LSE/HKEX: bid rings wrong bells
London investors sent a message to Hong Kong Exchanges & Clearing on Wednesday: “Pull the other one – it’s got bells on”. That old British expression of disbelief was apparent in the feeble 5 per cent jump in the London Stock Exchange’s shares. HKEX hopes to buy LSE for an enterprise value of £31.6bn. If this was likely to succeed, shares should have jumped by the 23 per cent premium offered.
The world’s great bourses are national institutions, or at least civic ones. Takeovers and mergers typically fail for this reason. The bosses of exchange groups – whose real businesses these days are data, clearing and derivatives – should not fool themselves otherwise. Thanks to Brexit, the UK government is in chaos. Even so, it cannot meekly nod this takeover through.
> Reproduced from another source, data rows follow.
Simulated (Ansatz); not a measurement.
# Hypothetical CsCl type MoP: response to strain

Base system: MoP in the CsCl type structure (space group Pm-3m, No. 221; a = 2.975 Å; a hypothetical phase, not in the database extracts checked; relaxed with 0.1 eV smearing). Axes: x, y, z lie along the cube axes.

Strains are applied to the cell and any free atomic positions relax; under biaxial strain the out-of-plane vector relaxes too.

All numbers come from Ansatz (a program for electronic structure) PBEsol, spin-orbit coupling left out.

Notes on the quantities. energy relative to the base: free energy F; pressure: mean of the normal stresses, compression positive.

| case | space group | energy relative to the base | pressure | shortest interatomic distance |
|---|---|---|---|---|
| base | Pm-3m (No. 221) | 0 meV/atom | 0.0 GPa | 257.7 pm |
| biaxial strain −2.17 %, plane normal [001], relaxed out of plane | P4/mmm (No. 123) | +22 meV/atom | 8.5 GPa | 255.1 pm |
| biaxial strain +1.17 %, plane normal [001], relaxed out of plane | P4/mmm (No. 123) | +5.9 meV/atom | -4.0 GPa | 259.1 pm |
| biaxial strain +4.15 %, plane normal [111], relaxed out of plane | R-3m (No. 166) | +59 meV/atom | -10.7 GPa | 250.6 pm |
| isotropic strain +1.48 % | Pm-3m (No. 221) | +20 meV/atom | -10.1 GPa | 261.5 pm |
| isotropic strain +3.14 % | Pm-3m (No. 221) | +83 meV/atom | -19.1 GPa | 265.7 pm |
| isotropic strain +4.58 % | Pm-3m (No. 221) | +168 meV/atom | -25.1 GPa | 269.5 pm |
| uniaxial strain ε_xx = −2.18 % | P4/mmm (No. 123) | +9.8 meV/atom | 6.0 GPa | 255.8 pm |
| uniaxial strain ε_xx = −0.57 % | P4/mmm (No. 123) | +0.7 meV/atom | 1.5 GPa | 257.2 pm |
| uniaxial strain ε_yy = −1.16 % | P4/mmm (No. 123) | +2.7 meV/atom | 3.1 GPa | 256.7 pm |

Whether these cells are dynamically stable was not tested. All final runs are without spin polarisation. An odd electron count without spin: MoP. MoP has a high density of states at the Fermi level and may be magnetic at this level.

HKEX is both too close to China and too divorced from it. As a big business based in a troubled autonomous territory, HKEX is more exposed to the hostility of the Chinese government than to its lucrative favour. The US may object to the deal on security grounds, even if the UK does not.
The attractions for HKEX boss Charles Li are clear. The takeover would create a new conduit for east and west to exchange capital, information and securities. It would dilute Chinese political risks borne by his business. Returns would surely beat those achieved by HKEX on its overpriced £1.4bn acquisition of the London Metal Exchange in 2012.
HKEX is offering £83.6 per share, a steep 26 times forward multiple of enterprise value to ebitda. But that is more affordable than it looks. First, sterling is weak. Second, HKEX could save hefty costs. Cash intended to cover an overhaul of creaky trading systems would instead help pay for a target with superior IT.
But cash constitutes less than quarter of the price. The rest is in HKEX’s volatile stock. This has been buoyed by fees from a slew of big floats that civil unrest imperils. Meanwhile, LSE shares have surged in response to its $27bn agreed bid for data and trading group Refinitiv. HKEX would only bid for LSE if this popular deal was dropped.
Sadly, Hong Kong unrest means HKEX looks more like a refugee than a gatekeeper to fast-growing Asia. As things stand, its bid approach for LSE is uncompelling.